I wanted to highlight some new stuff on the front page, but ended up redesigning it. I like this new version much better than the last one, even though it’s just a retool gone a bit out of hand. Other than still featuring Cleo, it includes a favorite feature of mine: random colors. Another ‘feature’: it doesn’t work properly in IE.
I can now hold in my hands the physical result of half a year of work, the freshly printed book for children called Jugosa cocina para niños (juicy cooking for kids) that, in addition to containing plenty of recipes meant for them to prepare by themselves (with an adult’s helping hand), includes all sorts of trivia about ingredients and the culinary art, and which, the author says, is meant to help the children recognize the value in the food that they eat, think about nutrition, and put their creativity into practice. It was a fun project, in which I was involved as an art director and layout designer.
In 2006, for my workshop course in that year’s first semester, I created a graphic work that ironized technology and how the Monkey King (humanity) wreaks havoc on Earth through its lack of restraint and its egocentrism. The next semester I was to base an animation on that work.
This was a semester-long project (it kind of doesn’t show, due to a long preliminary process) for Sebastián Skoknic and Bryan Phillips’s course. Other than being my longest animation since, it marks the first time I ever did anything resembling sound design; I even splashed a bit in the tub to get some water sounds. The most interesting part was using the Game Boy Camera (thus the Game Boy sound hardware) for the electronic noise, which I think worked very well.
The subject of this piece remains the same as the one it’s based on, though I didn’t make any specific references to video games this once, just computers.
In the tradition of writing a new post for every new front page design I make, I guess I need to write this. My late feline friend, Cleo, passed away yesterday. I spent half my life with her at my side. So, I made a simple new design in her memory.
Since I didn’t like the front page design I made last time, especially because of that glitch in Firefox, I decided to make a quick new one, and, in the process, get a bit more acquainted with Javascript. I think that the end result is pretty cute. It works properly at least in Firefox and Internet Explorer.
As of today (yesterday), I am a professional graphic designer. My final project, which I now refer to as Campodecolor (Spanish for ‘Colorfield’), was the same videogame I have been talking about for some time, the one about visual composition. It’s not finished as a project, but an important milestone has been reached: its first purpose has been accomplished, which was to get me my degree. Of course.
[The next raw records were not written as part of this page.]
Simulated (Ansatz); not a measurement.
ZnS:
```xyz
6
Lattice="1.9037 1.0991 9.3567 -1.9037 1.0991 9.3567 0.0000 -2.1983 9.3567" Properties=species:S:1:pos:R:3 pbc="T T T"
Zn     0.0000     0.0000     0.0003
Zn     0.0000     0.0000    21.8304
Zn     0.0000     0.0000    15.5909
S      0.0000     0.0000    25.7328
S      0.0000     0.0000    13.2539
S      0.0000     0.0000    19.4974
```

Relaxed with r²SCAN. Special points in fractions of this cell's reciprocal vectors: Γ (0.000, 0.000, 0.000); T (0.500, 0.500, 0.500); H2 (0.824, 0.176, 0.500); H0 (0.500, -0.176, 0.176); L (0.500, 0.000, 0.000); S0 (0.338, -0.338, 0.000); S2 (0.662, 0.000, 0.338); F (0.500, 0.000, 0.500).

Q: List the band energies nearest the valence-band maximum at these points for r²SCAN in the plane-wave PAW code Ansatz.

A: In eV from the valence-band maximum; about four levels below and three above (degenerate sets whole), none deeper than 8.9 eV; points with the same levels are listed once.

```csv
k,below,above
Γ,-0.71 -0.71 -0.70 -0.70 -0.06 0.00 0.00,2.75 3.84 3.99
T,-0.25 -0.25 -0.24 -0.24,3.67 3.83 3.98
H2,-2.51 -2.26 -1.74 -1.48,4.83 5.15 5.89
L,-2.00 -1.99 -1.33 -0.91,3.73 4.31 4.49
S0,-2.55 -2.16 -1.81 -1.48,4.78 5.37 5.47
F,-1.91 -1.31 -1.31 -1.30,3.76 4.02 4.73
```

Here’s my project report (in Spanish), which is a bit out of date and a bit incomplete, but I guess it shows the main arguments that support my project. I have touched on these a bit in past posts, and I might do it further in the future, because they are based on my opinion that videogames, as an artform, can be a relevant contribution to society.
For my defense I had to —evidently— show the game, and do a presentation of basically a recap of the same points already covered on the report. On top of that, during the past week I recorded some playtests, and edited a brief video with that material to show to the committee that graded my work. It was pretty funny to watch the testers stumble around and finally grasp the mechanics a bit, though some came to the conclusion that the game was more about the music than the visual aspect, which, I suppose, is a compliment to the sound design in the end.
I have uploaded the version of the game that I presented today (yesterday). The algorithms are still lacking, I’m afraid, but I plan to make them my top priority now. The dynamic audio is created using the minor pentatonic scale, with the sound of a Rhodes piano, as recorded by Guy Cockroft. I’m glad it sounds as well as it does, considering the notes are selected randomly from the scale. Since it seems to be crediting time, I have to thank Stephen Lavelle and muku for their invaluable help and suggestions on all aspects of my game. Also, of course, my teacher throughout this whole process, Eduardo Castillo. (continue reading)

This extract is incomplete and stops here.